Let’s face it. Our systems are failing us. They were founded on an unsustainable false premise that some people were inherently of higher worth while others were inherently of lesser worth. And the reality is that this is an inherent lie destined for collapse. We can do everything we can imagine to prolong the inevitable. But there are limits to this imagination. And we are fast approaching this limit.
If there’s one thing I can say I agree with some people on, it is the possibility that America might be teeter tottering on the edge of collapse. I know that probably sounds pretty fatalistic and morose. But, we have to face the facts. Everything that can go wrong with a country is on the rise in America. And sadly, there doesn’t seem to be much incentive for too many folks to put in the internal work to redeem it.

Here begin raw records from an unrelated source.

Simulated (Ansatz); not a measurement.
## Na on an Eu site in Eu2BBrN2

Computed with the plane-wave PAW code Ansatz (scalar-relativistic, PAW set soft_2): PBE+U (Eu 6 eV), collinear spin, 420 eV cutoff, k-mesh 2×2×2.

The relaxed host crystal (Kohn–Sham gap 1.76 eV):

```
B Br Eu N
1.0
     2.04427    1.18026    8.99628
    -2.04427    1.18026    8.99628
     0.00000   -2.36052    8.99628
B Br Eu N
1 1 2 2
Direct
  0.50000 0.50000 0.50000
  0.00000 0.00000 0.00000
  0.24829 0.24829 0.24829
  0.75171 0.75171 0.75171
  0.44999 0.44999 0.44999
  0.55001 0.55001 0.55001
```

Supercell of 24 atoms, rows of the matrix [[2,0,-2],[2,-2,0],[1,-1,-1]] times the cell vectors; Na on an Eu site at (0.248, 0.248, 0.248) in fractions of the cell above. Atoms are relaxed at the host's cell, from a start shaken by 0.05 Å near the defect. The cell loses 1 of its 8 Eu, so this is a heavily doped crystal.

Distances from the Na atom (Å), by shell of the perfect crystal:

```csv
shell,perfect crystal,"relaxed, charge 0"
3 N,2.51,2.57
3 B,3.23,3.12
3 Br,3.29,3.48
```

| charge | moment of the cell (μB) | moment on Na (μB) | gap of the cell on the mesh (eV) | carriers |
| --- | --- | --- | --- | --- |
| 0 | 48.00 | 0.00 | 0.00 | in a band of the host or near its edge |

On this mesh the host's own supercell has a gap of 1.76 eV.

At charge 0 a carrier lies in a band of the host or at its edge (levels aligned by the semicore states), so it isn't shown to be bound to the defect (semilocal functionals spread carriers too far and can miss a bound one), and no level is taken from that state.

Yes there are some of us who came together to hit the snooze button on the alarm warning us that it was almost time for our appointment for us to reap what we’ve sown. But, if we don’t do something with this little reprieve besides get back in the bed and pull the covers over our heads, there’s going to be very little hope for us to set a course correction that minimizes the damage from the impact we’re headed for. So what can we do to soften the blow? The short answer is art. Hence, “The Art of the Real”.
Art, at its highest expression, challenges us to go both within ourselves and beyond ourselves creating relational space for us to join with others in a greater appreciation for what is humanly possible. If this doesn’t make sense, consider how great musical artists have produced works that drew in people from all walks of life into a place of mutual appreciation. And of course, it’s not just music. Paintings, poetry, pottery and other creative expressions that don’t start with the letter p have all done their part to foster appreciation of and for the other people’s powers of perception, perspective, and perspicacity 😅. All of which contribute to the artist’s capacity to create works that invite us into their worlds and imagine the possibilities of what untapped resources dwell within us just seeking the opportunity for expression.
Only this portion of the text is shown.